KittenTTS WhatsApp

Other

Voice-to-voice mode for WhatsApp using KittenTTS + ffmpeg. Transcribe incoming audio with whisper, reply with a TTS voice note converted to WhatsApp-compatib...

Install

openclaw skills install kittentts-whatsapp

KittenTTS WhatsApp Voice

Generates WhatsApp-compatible voice notes from text using KittenTTS + ffmpeg. Specifically solves the format mismatch that causes silent failures: KittenTTS outputs 24kHz WAV → converted to 16kHz OGG Opus via ffmpeg → sent as WhatsApp voice note.

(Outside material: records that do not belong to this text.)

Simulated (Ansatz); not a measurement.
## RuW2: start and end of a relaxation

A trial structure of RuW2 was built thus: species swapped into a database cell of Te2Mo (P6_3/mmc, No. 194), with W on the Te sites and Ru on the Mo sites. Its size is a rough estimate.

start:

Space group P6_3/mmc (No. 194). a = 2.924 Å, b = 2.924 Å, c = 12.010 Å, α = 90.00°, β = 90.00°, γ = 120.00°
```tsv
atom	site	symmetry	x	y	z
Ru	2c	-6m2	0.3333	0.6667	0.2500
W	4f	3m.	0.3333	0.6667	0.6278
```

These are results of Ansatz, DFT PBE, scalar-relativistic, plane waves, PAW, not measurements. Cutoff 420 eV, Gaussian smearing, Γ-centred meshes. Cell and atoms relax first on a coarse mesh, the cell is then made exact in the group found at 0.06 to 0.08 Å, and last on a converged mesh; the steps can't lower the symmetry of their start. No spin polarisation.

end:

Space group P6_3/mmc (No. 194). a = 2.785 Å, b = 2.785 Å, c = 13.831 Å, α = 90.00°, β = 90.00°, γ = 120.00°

⚠️ Read before installing. This skill installs system packages and downloads large ML models. See Setup below.

System Dependencies

Dependency	Install command	Size	Notes
`ffmpeg`	`apt-get install -y ffmpeg`	~30MB	Available in most distro repos
`kittentts`	`pip3 install kittentts --break-system-packages`	pulls ~25-80MB from Hugging Face on first run	Python package
`libopus`	bundled with ffmpeg	—	OGG encoding support
`soundfile`	pulled by kittentts	—	Python package

Network Calls

First run: downloads TTS model (~25-80MB) from huggingface.co/KittenML based on model size chosen
No API keys required — fully offline capable after model download
Set HF_TOKEN env var to avoid unauthenticated rate limits on model download

Model Options

Model	Parameters	Size	Hugging Face ID
nano (int8)	15M	25MB	`KittenML/kitten-tts-nano-0.8-int8`
nano	15M	56MB	`KittenML/kitten-tts-nano-0.8-fp32`
micro	40M	41MB	`KittenML/kitten-tts-micro-0.8`
mini	80M	80MB	`KittenML/kitten-tts-mini-0.8`

Default: kitten-tts-mini-0.8 (best quality). Change in scripts/tts_walkie.sh.

Setup

Run these manually before the skill is used:

# 1. System package (requires root/privileged)
apt-get install -y ffmpeg

# 2. Python package
pip3 install kittentts --break-system-packages

# 3. Optional: set Hugging Face token to avoid rate limits
# echo 'export HF_TOKEN="hf_your_token_here"' >> ~/.bashrc

Restart OpenClaw after installing dependencies so the new packages are in PATH.

Usage

TTS only (no transcription)

bash scripts/tts_walkie.sh "Your message here" Bella
# Output: /tmp/walkie_reply.ogg (16kHz OGG Opus, WhatsApp-ready)

Transcription only (optional — requires whisper)

# Install whisper (one-time, ~140MB-1.4GB depending on model)
pip3 install whisper --break-system-packages

bash scripts/transcribe.sh /path/to/audio.ogg [model]
# Model: tiny | base | small | medium | large (default: base)

Voices

Available: Bella, Jasper, Luna, Bruno, Rosie, Hugo, Kiki, Leo

Default: Bella

Security Notes

Audio files are written to a private /tmp/kittentts-walkie/ directory (mode 700) — only the running user can read them.
WAV intermediates are cleaned up immediately after conversion; only the OGG is kept for sending.
Set VOICE_SPEED env var to adjust speech rate (default: 1.0).

Files

kittentts-whatsapp/
├── SKILL.md
└── scripts/
    ├── tts_walkie.sh      # TTS + ffmpeg conversion (speed is now used)
    └── transcribe.sh       # whisper transcription (optional)

⚠️ Privileged Install Warning

The dependency install commands use --break-system-packages and apt-get install -y. These require root privileges and modify system packages. Review before running if you are on a managed system.

Troubleshooting

Audio sends but is silent or rejected by WhatsApp: → Run ffprobe -v quiet -print_format json -show_streams /tmp/walkie_reply.ogg → Must show codec_name: opus and sample_rate: 48000 (or 16000). If not, the ffmpeg chain failed.

TTS generation is slow: → Switch to a smaller model (nano instead of mini) in scripts/tts_walkie.sh.

Hugging Face download rate limit: → Set HF_TOKEN in your environment. Free accounts get lower rate limits.